Tafel Power

The World's Largest Data-Center Market Has No New Gas in the Queue

For hyperscalers and infra funds in PJM: Northern Virginia leads the country in data-center demand growth and has almost no deliverable new gas behind it.

For hyperscalers · For infra funds · pjm · gas · northern-virginia · dominion · capacity-market

Tafel Power · June 11, 2026 · 2 min read


Everyone knows PJM's Dominion zone, Northern Virginia, holds the largest concentration of data centers on earth. Less understood is how little new gas is actually coming to serve it. On PJM's own load forecast, the Dominion zone leads all of PJM in summer peak growth, roughly +6.7 GW to 2030. On the supply side, the entire PJM interconnection queue holds only about 0.7 GW of gas that is signed, near-term, and still to be built.

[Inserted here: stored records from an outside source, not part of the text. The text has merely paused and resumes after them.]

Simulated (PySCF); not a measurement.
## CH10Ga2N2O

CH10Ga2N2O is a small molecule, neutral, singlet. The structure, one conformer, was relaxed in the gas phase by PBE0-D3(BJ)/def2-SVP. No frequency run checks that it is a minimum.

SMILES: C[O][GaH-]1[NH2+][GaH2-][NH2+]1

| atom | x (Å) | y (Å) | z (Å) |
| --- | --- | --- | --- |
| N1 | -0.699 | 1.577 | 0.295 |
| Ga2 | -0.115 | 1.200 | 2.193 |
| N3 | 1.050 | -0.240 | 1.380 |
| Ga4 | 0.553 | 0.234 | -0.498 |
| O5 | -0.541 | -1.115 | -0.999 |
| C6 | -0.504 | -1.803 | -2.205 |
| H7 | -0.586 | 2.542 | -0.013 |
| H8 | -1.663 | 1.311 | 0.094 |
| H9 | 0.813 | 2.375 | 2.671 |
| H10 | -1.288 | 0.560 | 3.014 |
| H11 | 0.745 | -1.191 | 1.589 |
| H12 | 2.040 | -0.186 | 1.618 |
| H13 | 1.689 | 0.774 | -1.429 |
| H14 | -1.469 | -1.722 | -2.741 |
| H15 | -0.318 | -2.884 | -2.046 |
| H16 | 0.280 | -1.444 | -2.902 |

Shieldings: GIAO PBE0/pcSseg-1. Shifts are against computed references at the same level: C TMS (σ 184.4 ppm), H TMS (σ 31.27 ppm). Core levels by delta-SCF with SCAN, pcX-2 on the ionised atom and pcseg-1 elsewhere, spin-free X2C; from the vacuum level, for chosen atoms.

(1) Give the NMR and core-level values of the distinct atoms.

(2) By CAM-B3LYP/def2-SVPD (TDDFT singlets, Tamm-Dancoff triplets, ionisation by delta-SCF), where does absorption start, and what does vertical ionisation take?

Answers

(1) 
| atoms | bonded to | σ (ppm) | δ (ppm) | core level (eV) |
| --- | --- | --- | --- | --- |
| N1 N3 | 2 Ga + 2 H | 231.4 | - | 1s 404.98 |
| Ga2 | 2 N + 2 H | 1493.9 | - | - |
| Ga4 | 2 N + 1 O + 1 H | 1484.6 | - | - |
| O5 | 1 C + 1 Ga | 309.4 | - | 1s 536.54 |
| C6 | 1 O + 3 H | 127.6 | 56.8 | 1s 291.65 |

The queue is not how PJM builds firm power

PJM is a capacity market, not an energy-only merchant market like ERCOT. A developer does not need a merchant queue position to earn on firm capacity; the capacity auction pays for it. So near-term firm power leans on the existing gas fleet (about 95 GW across PJM), the capacity auction, and behind-the-meter arrangements. New gas still interconnects, but in PJM the queue is a weaker near-term supply signal than it is in ERCOT, and it understates the firm power the fleet and the auction already provide.

That does not make the constraint less real. PJM capacity-auction prices have moved up sharply as data-center demand pulls on a fleet that is not growing fast, and Northern Virginia, the zone with the most demand, has almost no deliverable new gas of its own.

What this changes for the buyer

Hyperscaler energy leads. In PJM, the firm-power question is a capacity-market and existing-fleet question, not a queue question. Underwrite the capacity cost and the fleet's available headroom, and treat behind-the-meter generation as the faster path where the queue and the auction cannot deliver on your timeline. Northern Virginia buys you fiber, latency, and an existing ecosystem, at some of the highest and most volatile power costs of any major market.

Infra funds. A merchant new-gas thesis has little room in PJM, because the capacity market and the incumbents, not new queue entrants, meet the load. The investable firm-power angles are existing assets, uprates, and behind-the-meter structures, not a speculative new-build queue position.

Methodology

The 0.7 GW deliverable figure is reconciled from PJM's public New Services Queue (the PlanningQueues feed): gas projects that are progressing, hold an executed interconnection agreement, and target a 2026 to 2028 in-service date, excluding withdrawn and already-operating projects. It is Tafel Power's filtered estimate, not a PJM-published category. Demand growth by zone is from PJM's 2026 Load Forecast Report. The 95 GW existing-gas figure is from EIA-860M, grouped by balancing authority. Figures reflect mid-2026 snapshots and may have changed since.

All data compiled by Tafel Power from public sources. Framing informed by the firm's transaction advisory work in ERCOT and cross-ISO markets.